Chaining iterators for C++

Solution 1:

Came across this question while investigating for a similar problem.

Even if the question is old, now in the time of C++ 11 and boost 1.54 it is pretty easy to do using the Boost.Range library. It features a join-function, which can join two ranges into a single one. Here you might incur performance penalties, as the lowest common range concept (i.e. Single Pass Range or Forward Range etc.) is used as new range's category and during the iteration the iterator might be checked if it needs to jump over to the new range, but your code can be easily written like:

#include <boost/range/join.hpp>

#include <iostream>
#include <vector>
#include <deque>

int main()
{
  std::deque<int> deq = {0,1,2,3,4};  
  std::vector<int> vec = {5,6,7,8,9};  

  for(auto i : boost::join(deq,vec))
    std::cout << "i is: " << i << std::endl;

  return 0;
}

Solution 2:

In C++, an iterator usually doesn't makes sense outside of a context of the begin and end of a range. The iterator itself doesn't know where the start and the end are. So in order to do something like this, you instead need to chain together ranges of iterators - range is a (start, end) pair of iterators.
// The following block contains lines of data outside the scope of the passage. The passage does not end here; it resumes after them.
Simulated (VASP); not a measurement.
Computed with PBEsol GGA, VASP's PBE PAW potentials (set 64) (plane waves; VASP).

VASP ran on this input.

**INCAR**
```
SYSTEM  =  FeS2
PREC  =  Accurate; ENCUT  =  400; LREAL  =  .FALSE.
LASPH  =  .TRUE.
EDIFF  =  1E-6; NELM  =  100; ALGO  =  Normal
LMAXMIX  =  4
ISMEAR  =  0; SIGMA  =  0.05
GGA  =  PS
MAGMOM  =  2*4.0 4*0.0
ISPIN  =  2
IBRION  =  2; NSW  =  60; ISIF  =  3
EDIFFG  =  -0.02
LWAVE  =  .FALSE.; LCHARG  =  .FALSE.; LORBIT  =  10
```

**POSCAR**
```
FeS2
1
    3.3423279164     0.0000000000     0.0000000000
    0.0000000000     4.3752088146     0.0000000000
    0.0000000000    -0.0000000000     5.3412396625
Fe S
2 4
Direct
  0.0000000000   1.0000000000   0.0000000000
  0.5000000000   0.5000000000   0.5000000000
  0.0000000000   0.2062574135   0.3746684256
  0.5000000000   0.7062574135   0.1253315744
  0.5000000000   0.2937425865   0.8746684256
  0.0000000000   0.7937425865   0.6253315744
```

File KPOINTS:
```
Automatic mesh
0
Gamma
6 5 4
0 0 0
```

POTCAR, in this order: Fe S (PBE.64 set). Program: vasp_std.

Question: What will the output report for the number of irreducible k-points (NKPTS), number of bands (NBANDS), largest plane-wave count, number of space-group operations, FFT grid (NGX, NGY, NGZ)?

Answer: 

Takes a look at the boost::range documentation. It may provide tools for constructing a chain of ranges. The one difference is that they will have to be the same type and return the same type of iterator. It may further be possible to make this further generic to chain together different types of ranges with something like any_iterator, but maybe not.

Solution 3:

I've written one before (actually, just to chain two pairs of iterators together). It's not that hard, especially if you use boost's iterator_facade.

Making an input iterator (which is effectively what Python's chain does) is an easy first step. Finding the correct category for an iterator chaining a combination of different iterator categories is left as an exercise for the reader ;-).